Is it ever OK to buy a new car? You won’t find many people advocating that practice. Rather it’s viewed as the cardinal personal financial sin. Anyone considering buying a new car instead of a used one runs the risk of being called a foolish, image conscious over spender.
That’s a tough rap. I don’t want to be lumped into that crowd. But c’mon…is it really that big a deal to buy a new car?
I’ll answer my own question by saying “It depends.”
Buy a New Car: Want vs. Need
I don’t believe anyone can justifiably say they need a new car. There will always be a used alternative to satisfy any life scenario. Even a family of twelve can find a used passenger van on the market.

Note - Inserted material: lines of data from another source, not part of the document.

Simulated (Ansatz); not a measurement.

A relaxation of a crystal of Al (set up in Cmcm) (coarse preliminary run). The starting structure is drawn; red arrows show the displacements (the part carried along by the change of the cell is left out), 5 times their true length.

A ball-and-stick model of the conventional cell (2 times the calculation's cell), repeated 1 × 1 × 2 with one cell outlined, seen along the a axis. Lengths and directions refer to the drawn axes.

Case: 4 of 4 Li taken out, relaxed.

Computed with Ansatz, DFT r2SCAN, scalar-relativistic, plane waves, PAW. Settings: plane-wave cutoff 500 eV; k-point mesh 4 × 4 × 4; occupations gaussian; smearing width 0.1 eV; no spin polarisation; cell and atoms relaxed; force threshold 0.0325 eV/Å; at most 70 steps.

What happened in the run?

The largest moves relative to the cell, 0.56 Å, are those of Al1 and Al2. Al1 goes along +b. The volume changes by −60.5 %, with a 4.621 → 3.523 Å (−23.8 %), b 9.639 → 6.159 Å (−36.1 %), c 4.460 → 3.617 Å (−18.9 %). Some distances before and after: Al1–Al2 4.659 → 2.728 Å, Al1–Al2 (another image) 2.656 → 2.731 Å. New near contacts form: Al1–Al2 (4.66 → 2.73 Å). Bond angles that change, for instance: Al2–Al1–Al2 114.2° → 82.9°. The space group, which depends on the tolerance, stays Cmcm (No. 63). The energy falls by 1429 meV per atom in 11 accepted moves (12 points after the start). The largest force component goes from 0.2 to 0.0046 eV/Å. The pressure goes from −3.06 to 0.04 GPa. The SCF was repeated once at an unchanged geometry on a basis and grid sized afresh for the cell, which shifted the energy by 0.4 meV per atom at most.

Clearly a new car is a want and I’m perfectly fine with that. People should not be condemned for wanting something new. My wife and I just purchased our first completely matching bedroom suite this past week after 18 years of marriage. We’ve wanted a new one for a really long time but kid priorities and other financial matters have always taken precedence.
Could we have bought used furniture somewhere? Absolutely. (Actually already did that one for the first and only bedroom furniture of our marriage.) Will this new furniture decrease in value over the years? Again…yes. Could the money I would have saved have grown if channeled to an investment of some kind? Yes.
But we really wanted a new one and we saved the money to buy it with cash.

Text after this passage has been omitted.